The three-bedroomed council house is always busy. Only the Butlers' daughter has left home, and she has moved no further than around the corner. All but one of Charlie's nine sisters and four brothers live locally, as do Linda's two brothers.
The Butlers, like previous generations, have lived out their days on the Shankill, the tiny sectarian homeland to west Belfast's Protestants. The ordinariness of the domestic scene is mere veneer. 'That is where the Shankill Butchers dumped their victims,' says Charlie, matter-of-factly, pointing from his back garden on the Glencairn estate, at the top end of the Shankill Road.
In the early 1970s, terrorism came closer to home when Charlie's uncle was shot dead by loyalist terrorists. They apologised later; an unfortunate case of mistaken identity. Seven weeks ago, the Butlers were devastated by an IRA attack when Charlie's niece, Evelyn, her husband and her seven-year-old daughter were killed in the Shankill bomb. Evelyn's mum - also Evelyn - and her husband Bobby, who live next door, now care for their two surviving grandchildren - Lauren, four months, and Darren, nine.
Over coffee, Lauren, brought through by her grandmother, is passed from adult to adoring adult. Beautiful and chubby in pink, she is blessedly unaware of the tragedy. But Evelyn says Darren is 'still very confused'. He used to live just a few doors away. The house is already re-let but he wanders over hoping his mum will turn up.
'We don't hold any bitterness towards ordinary Catholics,' Evelyn says. 'We got so many cards from priests, nuns and Catholic people. That helped.'
Charlie, a taxi driver, dragged the bodies of his niece and her child from the wreckage but did not find out who they were until formal identification hours later. He and Bobby have just recently returned to work.
Charlie has always told Glen that Catholics are no different. He feels he needs to repeat the message now. But the boy has to take his father's word for it. From his house, the high railings which separate Glencairn from the Catholics in neighbouring Ligoniel are clearly visible. They keep Glencairn Catholic-free. Glen travels to Britain and Europe for Glasgow Rangers games 20 times a year, but he has never crossed the divide to make a Catholic friend. He says that does not concern him.
His father has perhaps five Catholic friends, but they seldom visit the Butlers because of fear of sectarian attack. 'One came up with a card and flowers on the day of the funerals. I had to phone him next day and chew the face off him because anything could have happened to him.'
Charlie may wish the fences between estates were not there, but he believes they 'keep us safe'. The fences shadow every aspect of the Butlers' lives, ensuring every problem is described in Catholic-Protestant terms. Charlie complains that Glencairn, built 18 years ago 'to take us out of the ghettos', has no facilities. He claims Catholic estates are better served and that 'chain stores descriminate against Protestants by not setting up here'.

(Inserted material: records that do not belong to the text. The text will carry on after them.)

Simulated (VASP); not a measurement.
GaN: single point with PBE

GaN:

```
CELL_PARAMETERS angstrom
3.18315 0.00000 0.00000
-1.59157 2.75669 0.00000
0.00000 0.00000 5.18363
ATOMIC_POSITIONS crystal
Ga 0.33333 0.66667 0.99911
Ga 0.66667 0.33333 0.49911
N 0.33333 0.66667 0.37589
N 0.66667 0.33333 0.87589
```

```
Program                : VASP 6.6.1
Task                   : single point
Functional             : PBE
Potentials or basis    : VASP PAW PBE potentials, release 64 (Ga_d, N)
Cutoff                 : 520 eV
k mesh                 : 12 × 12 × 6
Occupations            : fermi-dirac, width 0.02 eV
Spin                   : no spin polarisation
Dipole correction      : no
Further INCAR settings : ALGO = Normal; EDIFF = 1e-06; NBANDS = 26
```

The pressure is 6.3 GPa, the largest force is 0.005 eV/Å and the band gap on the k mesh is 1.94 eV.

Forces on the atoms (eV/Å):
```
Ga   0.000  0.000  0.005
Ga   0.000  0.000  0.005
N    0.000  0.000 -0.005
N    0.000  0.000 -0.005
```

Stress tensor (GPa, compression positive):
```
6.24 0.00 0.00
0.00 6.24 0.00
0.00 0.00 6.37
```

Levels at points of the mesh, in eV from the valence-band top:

Linda is vociferous about Glencairn's single shop and a chippie. 'The Catholic areas have cheaper stores and our food bills are much more expensive.'
There are no shopping trips across the divide. Tomorrow is one of the boys' birthdays, but Linda's search for a card is confined to the Shankill Road or the city centre. 'It is too dangerous,' says Charlie. 'The IRA has come into Catholic stores, closed them and told Protestants to leave. I used to drive a lot of people over there but not anymore.'
If the other side's terrorists don't get you, your own will oblige. The Glencairn's post office was recently closed after a robbery by loyalist gunmen.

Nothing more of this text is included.